[Smt-talk] Classical Form and Recursion
Brian Kane
brian.kane at yale.edu
Mon Mar 30 07:55:05 PDT 2009
Hi Everyone,
Four points come to mind, all related to issues of phenomenology:
1. Ildar Khannanov wrote in his last email:
> One can listen to music with eyes closed, in complete darkness. This
> will shut down the visual metaphorization process, together with
> spatial determination. It will be dark there like in the
> Mutterleib. It will be the real Lebenswelt of harmony, using the
> terms of Edmund Husserl. Tension, tone. Audible space has been
> nicely described by Husserl in his Ideen. Maurice Merleau-Ponty went
> a step further in Le visible et l'invisible. Music can present the
> world without the Other.
Typically, the "acousmatic" realm opened up by listening in darkened
settings or with eyes closed has been used to differentiate precisely
the two kinds of spaces (real physical space and, for lack of better
phrase, tonal space) that Ildar mentioned. The idea has a long
pedigree in Wagner, Zuckerkandl, Hans Jonas, Schaeffer, Lippman, and
most recently in Roger Scruton's work (I'll cite some evidence in a
moment). Thus, I don't think Ildar's claim can be supported. The
acousmatic setting may shut down (or lead us to believe that we are
shutting down) the "spatial determination," which I take to mean the
real spatial location of the sounds; but it is too strong to say that
it shuts down the "visual metaphorization process."

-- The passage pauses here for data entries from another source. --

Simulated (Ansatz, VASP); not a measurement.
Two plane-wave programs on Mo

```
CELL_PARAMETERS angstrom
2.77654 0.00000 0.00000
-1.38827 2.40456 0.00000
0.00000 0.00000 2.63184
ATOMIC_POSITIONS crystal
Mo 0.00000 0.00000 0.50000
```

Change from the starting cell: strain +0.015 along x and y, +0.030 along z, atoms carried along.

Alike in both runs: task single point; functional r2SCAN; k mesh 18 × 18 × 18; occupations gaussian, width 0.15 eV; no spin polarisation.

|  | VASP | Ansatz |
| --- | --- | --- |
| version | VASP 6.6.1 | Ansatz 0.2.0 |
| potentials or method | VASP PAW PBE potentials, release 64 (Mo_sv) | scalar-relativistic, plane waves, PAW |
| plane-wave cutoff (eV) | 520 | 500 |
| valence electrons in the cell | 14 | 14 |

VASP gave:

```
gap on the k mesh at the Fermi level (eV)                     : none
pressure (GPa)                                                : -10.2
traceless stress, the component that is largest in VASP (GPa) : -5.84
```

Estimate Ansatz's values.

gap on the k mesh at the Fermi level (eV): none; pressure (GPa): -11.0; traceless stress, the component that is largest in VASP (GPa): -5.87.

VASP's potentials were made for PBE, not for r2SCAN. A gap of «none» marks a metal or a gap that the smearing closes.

Here's an example from Scruton, for those who care (I've got other
examples in case you feel a strong antipathy for Scruton). You'll see
the distinction being drawn between the experienced (or phenomenal)
order of tones qua intentional objects vs. the perception of real
spatial situatedness, which gets slowly devalued as musically
irrelevant.
The person who listens to sounds, and hears them as music, is not
seeking in them for information about their cause, of for clues as to
what is happening. On the contrary, he is hearing the sounds apart
from the material world. They are detached in his perception, and
understood in terms of their experienced order: this is…the acousmatic
character of musical experience…What we understand, in understanding
music, is not the material world, but the intentional object: the
organization that can be heard in the experience (Scruton, The
Aesthetics of Music, 221)
A real locus classicus of this kind of thinking is in Wagner's
Beethoven essay, where the unsightly mechanism of the performer is
detached from the musical experience in the concert hall, and a "sound
world" (disclosed by the ear alone) is placed next to the "light
world"--which we assume to contain the sphere of physical-material
causality, or real spatiality a la Schopenhauer.
2. It's odd to invoke Husserl in this context as well. It is
especially odd to invoke the Lebenswelt next to the claim that "Music
can present the world without the Other." Husserl's concept of the
Lebenswelt, which is developed in the period around the Krisis, is a
constituted as an intersubjective structure. (A good example of how
this works is to take a look at the notion of "tradition" in Husserl's
essay on The Origin of Geometry.) The path that Husserl takes in the
later work always moves via intersubjectivity towards reduction, as
opposed to the Cartesian approach of the Ideas I, which was often
accused of being solipsistic. Iso Kern has a nice essay on this...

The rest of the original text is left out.